This was the status quo for a very long time. Mentioning people's race was like mentioning people's weight. It didn't work.
> I'm also not convinced that what we're doing now is working better than what was done in the 90s and 00s.
The 2005 study "Are Greg and Emily More Employable Than Jamal and Lakisha" applied to jobs 5000 times with a stack of carefully crafted fake resumes that were randomly assigned names that were either stereotypically white (e.g. Greg, Emily) or black (e.g. Jamal, Lakisha.) The same resumes with white sounding names received 50% more callbacks. Over 5000 job applications. What we were doing in the 90s/2000s was not working and the fact that many white people find the polite approach more comfortable is not a good reason to stick to it. This isn't a social problem-- we're talking about people's basic chance of success in life. This idea that we can have equal opportunity by deliberately avoiding intervention is a proven fallacy. Pushing through the discomfort to find what actually works is a worthwhile undertaking. If another race with a far larger population was 50% more likely to get job callbacks than you were, I guarantee you'd agree.
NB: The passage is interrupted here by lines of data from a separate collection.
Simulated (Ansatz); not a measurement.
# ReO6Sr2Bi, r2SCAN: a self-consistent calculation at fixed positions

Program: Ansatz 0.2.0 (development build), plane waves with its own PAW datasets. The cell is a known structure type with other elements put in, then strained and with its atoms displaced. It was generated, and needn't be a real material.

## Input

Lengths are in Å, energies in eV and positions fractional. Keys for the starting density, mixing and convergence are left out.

The increase in political tension our culture has seen in the past decade plus is vastly more complex than the most visible catalyst of any given moment. Blaming social progress for the increasing resistance to social progress doesn't make sense. You could just as easily blame fascism or any other activist end of a political blob. As flawed and overly bandwagoned as it may be, "wokeness" is addressing real problems that oppress people in measurable ways every day. "Anti-Wokeness" is just another value signalling position to have that highlights political fault lines far older than any living American.